Parallel Programming
(CUDA, openMP, MPI)

Introduction

This repository contains some implementations of parallel programming. 3 technologies are used : * openMP for shared memory topologies * openMPI for distributed memory topologies * CUDA for GPUs (graphic processing units)

Project 1

Description

This project contains parallelized implementations for the Gauss algorithm for linear systems using openMP and openMPI and comparing the parallelization and time gain between various parallel implementations and the serial one. In the file LU_serial.c, the original serial code has been given.

There are 4 parallel implementations of the algorithm with openMPI that differ in the type of data allocation and in the type of communication between the processes. The 1st type of data allocation is continous block allocation. So, if we have an array of 100x100 elements and n processes, the first 100/n lines of the array are allocated to the first process, the next 100/n lines are allocated to the next process. The 2nd type of data allocation is cyclic allocation of data. So, if we have an array of 100x100 elements and n processes, the first lines is allocated to the first process, the second line to the second process, ..., the n+1 line again to the first process etc. We also have 2 types of communication : broadcast communication and p2p communication. In broadcast communication, when a process has a result, it broadcasts the result to all processes. In the p2p communication, each process sends the calculated data only to the process that will use it. An algorithm has been implemented for each different combination of allocation type and communication type :

LU_block_bcast : block data allocation & broadcast communication
LU_block_p2p : block data allocation & p2p communication
LU_cyclic_bcast : cyclic data allocation & broadcast communication
LU_cyclic_p2p : cyclic data allocation & p2p communication

There is also 1 parallel implementation of the algorithm with openMP:

LU_omp

All the algorithms take as first argument an integer A and they create a square array AxA.

Compilation & Execution

First of all, you have to make sure you have installed in your machine :

openMP (http://openmp.org/wp/), which is pre-installed in some compilers
openMPI(http://www.open-mpi.org/), which can be installed

In order to execute all the different algorithms and compare their results, execute the following commands (adjust 4 to the cores of your machine):

make
./lu_serial 1500 			#execution of the serial algorithm

export OMP_NUM_THREADS=4	#define number of threads that will execute
./lu_omp 1500				#execution of the openMP algorithm

mpirun -np 4 ./lu_block_bcast 1500
mpirun -np 4 ./lu_block_p2p 1500
mpirun -np 4 ./lu_cyclic_bcast 1500
mpirun -np 4 ./lu_cyclic_p2p 1500

Project 2

Description

This project contains parallelized implementations for the algorithm used for 2-Dimension matrix multiplication with openMP and Cilk. 2 kinds of algorithms are used as beginning to work on :

serial : the classic algorithm
tiled : a block-tiled improved algorithm
recursive : a much more improved algorithm using recusrion
strassen : the most improved version of the algorithm All those initial forms are placed in the folder "Original Code" (those are initial implementations using openMP). Then, we use Cilk to create more improved versions of those algorithms.

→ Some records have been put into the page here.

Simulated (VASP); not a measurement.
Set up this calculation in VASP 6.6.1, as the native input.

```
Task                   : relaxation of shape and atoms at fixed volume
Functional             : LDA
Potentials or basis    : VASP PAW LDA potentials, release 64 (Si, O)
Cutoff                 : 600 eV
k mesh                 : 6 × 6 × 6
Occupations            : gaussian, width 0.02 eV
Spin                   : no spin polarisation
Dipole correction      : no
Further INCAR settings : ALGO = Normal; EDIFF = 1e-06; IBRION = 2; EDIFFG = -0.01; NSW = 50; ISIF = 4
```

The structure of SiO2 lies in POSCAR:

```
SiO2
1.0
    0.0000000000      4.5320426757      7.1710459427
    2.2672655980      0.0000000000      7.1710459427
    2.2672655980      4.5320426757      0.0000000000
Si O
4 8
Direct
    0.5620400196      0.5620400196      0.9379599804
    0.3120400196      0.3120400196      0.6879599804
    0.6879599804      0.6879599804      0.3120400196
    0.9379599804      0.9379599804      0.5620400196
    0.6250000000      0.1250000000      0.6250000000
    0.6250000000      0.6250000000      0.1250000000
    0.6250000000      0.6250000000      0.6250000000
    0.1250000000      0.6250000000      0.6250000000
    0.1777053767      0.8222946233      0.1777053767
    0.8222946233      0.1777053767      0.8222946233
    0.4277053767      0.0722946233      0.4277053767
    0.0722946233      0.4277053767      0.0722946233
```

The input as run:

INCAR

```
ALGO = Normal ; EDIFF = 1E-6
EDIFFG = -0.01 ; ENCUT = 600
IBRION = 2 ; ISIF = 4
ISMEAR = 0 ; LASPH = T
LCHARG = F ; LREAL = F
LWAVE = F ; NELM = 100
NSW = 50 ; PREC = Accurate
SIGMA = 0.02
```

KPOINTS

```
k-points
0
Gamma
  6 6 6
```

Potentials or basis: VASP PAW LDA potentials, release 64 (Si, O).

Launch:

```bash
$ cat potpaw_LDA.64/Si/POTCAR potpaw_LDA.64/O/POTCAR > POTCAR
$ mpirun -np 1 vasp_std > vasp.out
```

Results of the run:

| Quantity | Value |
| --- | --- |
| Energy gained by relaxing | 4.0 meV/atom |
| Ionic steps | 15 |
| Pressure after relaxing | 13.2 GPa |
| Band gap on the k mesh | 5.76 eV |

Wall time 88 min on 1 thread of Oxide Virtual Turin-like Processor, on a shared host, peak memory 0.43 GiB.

In the folder "Serial", there are 2 improved versions of serial algorithm:

mm_serial_for
mm_serial_spawn

In the folder "Tiled", there is 1 improved version of tiled algorithm :

par_mm_tiled2_c_j

In the folder "Recursive", there is 1 improved version of recursive algorithm using:

mm_recursive

In the folder "Strassen", there is 1 improvred version of strassen algorithm :

mm_parallel_strassen

Compilation & Execution

First of all, you have to also install Cilk. You can test each different version of the algorithm and compare their performance executing the following commands :

#In folder Original Code
make
./serial 800 100           #comparing performance for array of 800 elements with blocks in size of 10 elements
./tiled 800 10
./recursive 800 10
./strassen 800 10

#In folder Recursive
make
./recursive 800 10

#In folder Serial
make
./serial_spawn 800 10
./serial_for 800 10

#In folder strassen
make
./parallel_strassen 800 10

Project 3

Description

This repository contains a parallelized implementation of the algorithm of Floyd-Warshall using Cuda. For this reason, the code was transformed using CUDA language and an NVIDIA GPU was used in order to test the improved version and compare the performance. There are 3 different implementations based on the basic algorithm:

the basic implementation in CUDA
the tiled algorithm implemented in CUDA
the tiled algorithm implemented in CUDA and using the shared memory of the chip

The various files are serving the below functions :

apsp_main.c reads the input parameters, creates the graph, executes and monitors the time of each kernel (gpu & cpu), and validates the results
graph.c & graph.h contain helping functionalities about the graph, as well as the various versions of Floyd-Warshall algorithm.
cpu_kernels.c &cpu_kernels.h, calls the routines of graph.c for the cpu kernels
gpu_kernels.cu making everything that is necessary to call the gpu kernels (memory allocation in GPU, copy from/to GPU, parameters of kernels etc.)

Helping functions : alloc.c,error.c, timer.c, gpu_util.cu

In the file gpu_kernels, the 3 implementations are covered mainly in the following functions:

GPU_KERNEL_NAME(_naive)
GPU_KERNEL_NAME(_tiled_stage_1), GPU_KERNEL_NAME(_tiled_stage_2), GPU_KERNEL_NAME(_tiled_stage_3)
GPU_KERNEL_NAME(_tiled_shmem_stage_1), GPU_KERNEL_NAME(_tiled_shmem_stage_2),GPU_KERNEL_NAME(_tiled_shmem_stage_3)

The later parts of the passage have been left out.